But I don’t think like that is the only case, we need to have Kubernetes as in service from AWS. So it would be just kind of automation from point of cluster scaling but the issues like, which the native applications face, those will not be addressed and I don’t think that would be a great success. When we look at Google container engine, what is that? It is a container service from Google on top of Kubernetes. But nowadays, people don’t prefer to be a vendor lock in kind of thing.

[0:12:17.6] VIPUL: Right.

[0:12:18.1] RAHUL: I’m sure, AWS might be having a plan but we have to wait and watch.

[0:12:22.2] VIPUL: Which is also surprising if you think about it because ultimately, people are getting vendor locked into AWS even after using Kubernetes.

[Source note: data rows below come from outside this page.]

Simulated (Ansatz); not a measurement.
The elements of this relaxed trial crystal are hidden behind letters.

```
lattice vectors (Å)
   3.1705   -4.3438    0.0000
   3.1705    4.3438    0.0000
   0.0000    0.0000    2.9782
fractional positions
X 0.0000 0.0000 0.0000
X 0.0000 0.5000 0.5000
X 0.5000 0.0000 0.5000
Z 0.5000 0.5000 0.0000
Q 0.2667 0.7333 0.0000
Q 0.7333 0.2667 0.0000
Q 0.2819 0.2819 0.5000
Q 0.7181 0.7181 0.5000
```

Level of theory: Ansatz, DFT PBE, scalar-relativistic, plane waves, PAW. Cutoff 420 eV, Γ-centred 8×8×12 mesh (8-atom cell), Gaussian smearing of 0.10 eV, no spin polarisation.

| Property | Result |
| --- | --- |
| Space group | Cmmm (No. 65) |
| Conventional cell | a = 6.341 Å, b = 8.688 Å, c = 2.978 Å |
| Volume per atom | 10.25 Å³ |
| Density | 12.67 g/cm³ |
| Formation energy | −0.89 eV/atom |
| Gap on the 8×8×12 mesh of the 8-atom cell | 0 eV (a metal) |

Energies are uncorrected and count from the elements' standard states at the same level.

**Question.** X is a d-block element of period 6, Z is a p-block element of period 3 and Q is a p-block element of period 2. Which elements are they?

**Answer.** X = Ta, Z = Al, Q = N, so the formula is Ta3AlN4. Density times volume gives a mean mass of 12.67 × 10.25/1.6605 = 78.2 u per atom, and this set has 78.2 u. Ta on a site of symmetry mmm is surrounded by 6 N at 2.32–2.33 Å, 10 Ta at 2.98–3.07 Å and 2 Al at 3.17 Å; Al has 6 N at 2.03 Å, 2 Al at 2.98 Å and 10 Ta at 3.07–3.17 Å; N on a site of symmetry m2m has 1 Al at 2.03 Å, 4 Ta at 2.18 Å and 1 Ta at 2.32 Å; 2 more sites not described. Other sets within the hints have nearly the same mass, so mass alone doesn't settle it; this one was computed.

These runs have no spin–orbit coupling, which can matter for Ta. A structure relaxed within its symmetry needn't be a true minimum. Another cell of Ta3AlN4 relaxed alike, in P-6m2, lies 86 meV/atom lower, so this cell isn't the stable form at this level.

This thing I wanted to discuss about is like after you picked up Kubernetes, what other things do you have to do to get started with integrating with Kubernetes and how exactly did you map the whole Kubernetes along with the existing development cycle?

[0:12:47.4] RAHUL: Yeah, first thing is like, we have to dockerize our app and our application project or something like it was credit on four major components and when we want to deploy our provisional application, we have to bring up all the four components.

The first challenge was like dockerizing our, all the four models of application. So basically they were using Ruby on Rails. So we started off with dockerizing and building it an image. So, after that, the second challenge or the second choice was like which Docker image registry to choose and how to build automatically images for Docker. That one was basically addressed by Vishal and he can put up more light on like how we automated our building image pipeline for our application.

[0:13:42.2] VISHAL: Yeah, thanks Rahul. Our first challenge was to build the Docker image for our application and as Rahul mentioned that there were a couple of models are components, our application was divided into. So it was a bit challenging to build a Docker image for that application. Initially, we did with a basic Docker file and not worrying too much about cache layering and cache busting in the Docker file.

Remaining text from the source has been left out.